A Christian magistrate has been sacked after opposing adoption by gay parents on national television.
Richard Page, who sat on the family bench in Kent, has been struck off for his "biased and prejudiced" views.
He was previously sent for retraining after saying during an adoption hearing that it would be better for a child to be brought up by a mother and father than a same-sex couple.
During a BBC interview in March 2015 he said: "My responsibility as a magistrate, as I saw it, was to do what I considered best for the child, and my feeling was therefore that it would be better if it was a man and woman who were the adopted parents."
A spokesperson for the Judicial Conduct Investigations Office said his comments "would have caused a reasonable person to conclude he was biased and prejudiced against single sex adopters".
The 69-year-old was reprimanded in 2014 after he "allowed himself to be influenced by his religious beliefs and not by the evidence" during the family court hearing.
He was found guilty of serious misconduct which "brought the magistracy into disrepute".
Mr Page criticised the decision as "intolerant" and accused Lord Chancellor Michael Gove of "pandering to the new political orthodoxy".
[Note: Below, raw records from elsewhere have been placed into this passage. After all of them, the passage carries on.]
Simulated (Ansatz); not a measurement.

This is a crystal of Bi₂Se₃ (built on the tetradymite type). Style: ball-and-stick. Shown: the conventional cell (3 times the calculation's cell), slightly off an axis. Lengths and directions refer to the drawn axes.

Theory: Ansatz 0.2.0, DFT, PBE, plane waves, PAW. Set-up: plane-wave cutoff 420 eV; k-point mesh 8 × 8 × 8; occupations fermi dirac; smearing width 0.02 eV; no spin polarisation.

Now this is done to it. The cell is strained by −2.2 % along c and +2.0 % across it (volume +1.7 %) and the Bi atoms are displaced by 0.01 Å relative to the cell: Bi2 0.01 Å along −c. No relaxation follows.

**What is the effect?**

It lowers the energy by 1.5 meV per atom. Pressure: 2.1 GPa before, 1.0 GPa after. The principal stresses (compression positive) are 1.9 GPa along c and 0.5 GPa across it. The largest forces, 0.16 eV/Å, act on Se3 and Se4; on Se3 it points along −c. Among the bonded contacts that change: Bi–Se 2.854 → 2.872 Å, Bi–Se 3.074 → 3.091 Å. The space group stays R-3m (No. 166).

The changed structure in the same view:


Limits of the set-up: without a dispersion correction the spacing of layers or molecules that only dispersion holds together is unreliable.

He said: "As a magistrate, I have to act on the evidence before me and quite simply, I believe that there is not sufficient evidence to convince me that placing a child in the care of a same-sex couple can be as holistically beneficial to a child as placing them with a mum and dad as God and nature intended."
He added: "To punish me and to seek to silence me for expressing a dissenting view is deeply worrying. I shall challenge this decision as it is deeply illiberal and intolerant."
The Christian Legal Centre is supporting Mr Page and said his case has been used "to make a political statement".
Chief executive Andrea Minichiello Williams described the decision as "modern day madness".